2008

I. Buruma, A. Margalit, Occidentalism, Penguin Books, New York 2004, ISBN 88-06-17198-4

What do German Romantics, Friedrich Engels, Sayyid Qutb, Tolstoj and contemporary militant Islamists have in common? "Occidentalism" - sounds the provocative thesis put forward by Buruma and Margalit. Occidentalism is a dehumanising picture of the West, which portraits it as a soulless civilisation based on commodified social relationships and a materialist credo.

Like Orientalism - the tendency to look at the Orient as an immutable block based on a series of stereotypes - Occidentalism is based on prejudices and, as such, it engenders loathing and hatred. Whereas Orientalism, one can observe, is born in the colonising counterpart, Occidentalism - the hate for the West - is here traced back to Occident itself. It is precisely in the critics of European modernity that the authors find the first examples of Occidentalism. After a first introductory chapter, the book reconstructs the major strands of "Occidentalism": 1. the criticism of the alienating life of the modern metropolis, the "occidental city" (Chapter 2), and of its "mercantile" spirit, so strongly opposed to the cult of "heroes" (Chapter 3); 2. the opposition to what the authors call the "mind of the West", a mind without a soul, efficient like a calculator, but hopeless at doing what is humanly important (Chapter 4). This opposition is, from European critics of modernity to Islamist ideologists, the main source of contemporary Occidentalism.

Islamist ideologists certainly added something new to old forms of Occidentalism (the portrait of the West as idolatrous barbarism, as cult of a materialist false god, as it emerges from Chapters 5 and 6) but its source, always according to the authors, goes far back in time, to the Western critics of modernity themselves.

The thesis is very attractive, not least because of its simplicity. In an epoch desperately in search of tools for coping with what seems to be out of the capacity of human understanding (but perhaps simply requires a great deal of work and commitment), it does not come as surprise if Buruma's and Margalit's book appeared as "grandly illuminating" (Foreign Affairs).

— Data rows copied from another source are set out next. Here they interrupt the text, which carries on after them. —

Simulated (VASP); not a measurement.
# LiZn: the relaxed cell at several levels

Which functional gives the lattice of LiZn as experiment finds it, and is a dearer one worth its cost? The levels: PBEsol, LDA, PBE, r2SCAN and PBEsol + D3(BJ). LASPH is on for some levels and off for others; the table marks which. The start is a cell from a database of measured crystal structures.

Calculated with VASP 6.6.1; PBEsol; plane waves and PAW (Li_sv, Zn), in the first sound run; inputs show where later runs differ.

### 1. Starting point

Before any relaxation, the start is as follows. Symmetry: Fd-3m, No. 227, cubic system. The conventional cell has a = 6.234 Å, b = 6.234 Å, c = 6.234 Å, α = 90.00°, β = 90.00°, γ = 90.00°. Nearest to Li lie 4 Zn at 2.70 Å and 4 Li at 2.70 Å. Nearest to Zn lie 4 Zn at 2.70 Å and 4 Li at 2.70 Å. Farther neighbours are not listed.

However, the simplicity of the thesis, which explains the success of the book, also hides its main weaknesses. First, the analogy between Occidentalism and Orientalism is misleading. Occidentalism cannot be the simple counterpart of Orientalism, because the latter reflects the asymmetry of power between a colonising West and colonised East, which finds no equivalent in all the strands of Occidentalism analysed by the two authors. Neither the German romantics nor contemporary militant Islamists look at the West from the standpoint of a colonising power at the same time fascinated and repelled by the mysteries of the conquered exotic lands.

Second, doubts may arise as the meaning of the enterprise as a whole: how helpful is going back to German Romantics or the Russian Slavophiles in order to understand the contemporary Islamists' hate for the West? Do they have similar reasons for hating it? The point is not simply that such a 150-pages tour de force in two hundred years of worldwide intellectual history cannot but be inaccurate (none of the Islamist thinkers is quoted through his or her own writings, but always through "western" works on them). The problem is that putting together such different authors writing from such disparate historical and political contexts cannot but be misleading. It hides the different reasons, rooted in the different contexts, for hating the West, and in particular the fact that a critique of western modernity that has been done from within (such as that of Engels) cannot be put together with a critique that is done outside of it, from the perspective of someone who sees it as a possible danger but remains fundamentally stranger to it.